A piecewise function is a function composed of different expressions over various intervals of its domain. It allows for different behaviors in different sections of its input values, making it flexible for situations where a single expression might not suffice.
In our example, the function \( f(x) \) is given as piecewise with the following segments:

• \( f(x) = 0 \) for \( x < 0 \) and \( x > 2 \).
• \( f(x) = x \) between \( 0 \leq x \leq 1 \), showing a simple linear increase.
• \( f(x) = 2 - x \) from \( 1 < x \leq 2 \), demonstrating a linear decrease.

These segments mean that the behavior of \( f(x) \) changes at the points \( x = 0 \), \( x = 1 \), and \( x = 2 \). Understanding how each segment works and connects at these points helps to grasp the full behavior of piecewise functions. This function is particularly useful for constructing models that involve constraints or specific conditions over certain ranges.

Differentiability refers to the ability of a function to have a derivative at a particular point. For a function to be differentiable at a point, the function must be continuous there, and its slope should not abruptly change. In piecewise functions, differentiability often varies across its different segments.
For \( f(x) \), differentiability is evaluated in the following manner:

• It is differentiable in the open intervals \( (0, 1) \) and \( (1, 2) \) where the respective expressions \( f(x) = x \) and \( f(x) = 2-x \) are linear.
• It is not differentiable at the points where the definition changes: \( x = 0 \), \( x = 1 \), and \( x = 2 \), because there are abrupt changes in direction or slope.
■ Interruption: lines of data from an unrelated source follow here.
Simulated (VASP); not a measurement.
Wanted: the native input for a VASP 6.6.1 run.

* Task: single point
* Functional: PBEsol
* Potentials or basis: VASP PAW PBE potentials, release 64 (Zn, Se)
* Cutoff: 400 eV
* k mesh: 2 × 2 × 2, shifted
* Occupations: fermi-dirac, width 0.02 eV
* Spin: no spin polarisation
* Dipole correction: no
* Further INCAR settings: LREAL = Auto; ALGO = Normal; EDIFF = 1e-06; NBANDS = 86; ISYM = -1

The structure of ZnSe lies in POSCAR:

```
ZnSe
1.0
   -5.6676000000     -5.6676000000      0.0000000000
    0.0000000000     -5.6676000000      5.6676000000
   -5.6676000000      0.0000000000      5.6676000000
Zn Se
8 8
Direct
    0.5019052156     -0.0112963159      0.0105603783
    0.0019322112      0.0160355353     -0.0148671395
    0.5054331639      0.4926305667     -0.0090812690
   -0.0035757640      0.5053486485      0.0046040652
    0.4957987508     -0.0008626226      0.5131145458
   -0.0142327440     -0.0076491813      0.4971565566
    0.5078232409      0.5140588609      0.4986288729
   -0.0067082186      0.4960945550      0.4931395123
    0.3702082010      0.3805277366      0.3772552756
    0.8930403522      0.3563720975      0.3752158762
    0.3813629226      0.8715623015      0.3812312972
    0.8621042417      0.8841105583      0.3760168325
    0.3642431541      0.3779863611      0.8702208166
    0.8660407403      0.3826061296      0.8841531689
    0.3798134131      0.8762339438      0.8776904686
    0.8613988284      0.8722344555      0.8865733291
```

On the other hand, because \( g(x) \) is obtained by integrating \( f(x) \), it results in a function that is smoothly connected across intervals, making it differentiable over the entire domain \( (0, 2) \). This is often true for integrals of piecewise continuous functions provided the pieces of the original function connect smoothly.

Sketching the graphs of piecewise functions and their integral can reveal much about their behavior. Let's break down the process for \( f(x) \) and \( g(x) \), step-by-step:

• **\( f(x) \):** Start with a horizontal line at zero for \( x < 0 \) and \( x > 2 \). From \( 0 \leq x \leq 1 \), draw a line increasing linearly to \( x = 1 \). Extend a linear decreasing line from \( x = 1 \) to \( x = 2 \). This shows a simple linear change within each interval.
• **\( g(x) \):** Understanding that \( g(x) \), as the integral, can be constructed by accumulating area. It starts from zero; \( g(x) = \frac{x^2}{2} \) as a parabola from \( 0 \leq x \leq 1 \). From \( 1 < x \leq 2 \), \( g(x) = 2x - \frac{x^2}{2} \) indicates a more rapid increase until it tops out at a value of \( 2 \) at \( x = 2 \).

Graphing helps to visually assess where changes and breaks occur, particularly in examining points of differentiability and behavior across intervals. Sketching serves as a powerful tool to interpret the overall nature of a function within a problem.